Effect of engine variables on Ignition lag
1) Fuel- it is depend on chemical nature of fuel. The higher, the self-ignition temp of fuel, the longer will be the ignition lag.
2) Mixture Ratio-The ignition lag is smallest for the mixture ratio which gives the maximum temperature this mixture ratio is somewhat richer than the stoichiometric ratio.
3) Initial pressure and temperature –increasing the intake temp, pressure, compression ratio and retarding spark, all reduce the ignition lag.
4) Electrode gap-It affects establishment of the nucleus of flame. If the gap is too small, quenching of the flame nucleus may occur & rang of fuel –air ratio for the development of a flame nucleus is reduced.
5) Compression ratio-An increase in the compression ratio can reduce the ignition lag.
6) Turbulence-Ignition lag is not much affected by turbulence intensity. Turbulence is directly proportional to engine speed.
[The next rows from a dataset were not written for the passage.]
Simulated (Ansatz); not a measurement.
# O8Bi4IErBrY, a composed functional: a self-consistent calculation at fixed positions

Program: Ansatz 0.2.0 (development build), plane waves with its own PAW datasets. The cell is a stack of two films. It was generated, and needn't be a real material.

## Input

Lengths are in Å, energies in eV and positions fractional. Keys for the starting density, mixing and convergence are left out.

Effects of engine variables of Flame propagation
1) Fuel-Air ratio-Maximum flame velocities occur when mixture strength is 10% of stoichiometric. Lean mixtures release less thermal energy resulting in lower flame temperature & flame speed. Very rich mixtures have incomplete combustion (Some carbon only burns to CO & not to CO2), which results in production of less thermal energy & hence flame speed is again low.
2) Compression ratio-A higher compression ratio increases the pressure & temperature of the working mixture & decrease the concentration of residual gases. High pressures & temperature of the compressed mixture also speed up the flame propagation.
3) Intake temp & pressure-Increase in the intake temperature & pressure increases the flame speed.
4) Engine load-With increases in the engine load the cycle pressures increase. Hence the flame speed increases.
5) Turbulence-The flame speed is very low in non-turbulent mixtures. A turbulent motion of the mixture intensifies the processes of heat transfer & mixing of the burned & unburned portions in the flame front (diffusion). These two factors cause the velocity of turbulent flame to increase practically in proportion to the turbulence velocity. However, excessive turbulence is also undesirable.
6) Engine speed - The higher the engine speed the greater the turbulence inside the cylinder. For this reason the flame speed increases almost linearly with engine speed. The crank angle required for the flame propagation, which is the main phase of combustion, will remain almost constant at all speed.
7) Engine size- Engine of similar design generally run at the same piston speed. This is achieved by smaller engine having larger RPM & larger engines having smaller RPM. Due to the same piston speed. The inlet velocity, the degree of turbulence & the flame speed are nearly same in similar engines regardless of the size. i.e. the number of crank degrees required for flame travel will be about the same irrespective of engine size, provided the engine are similar.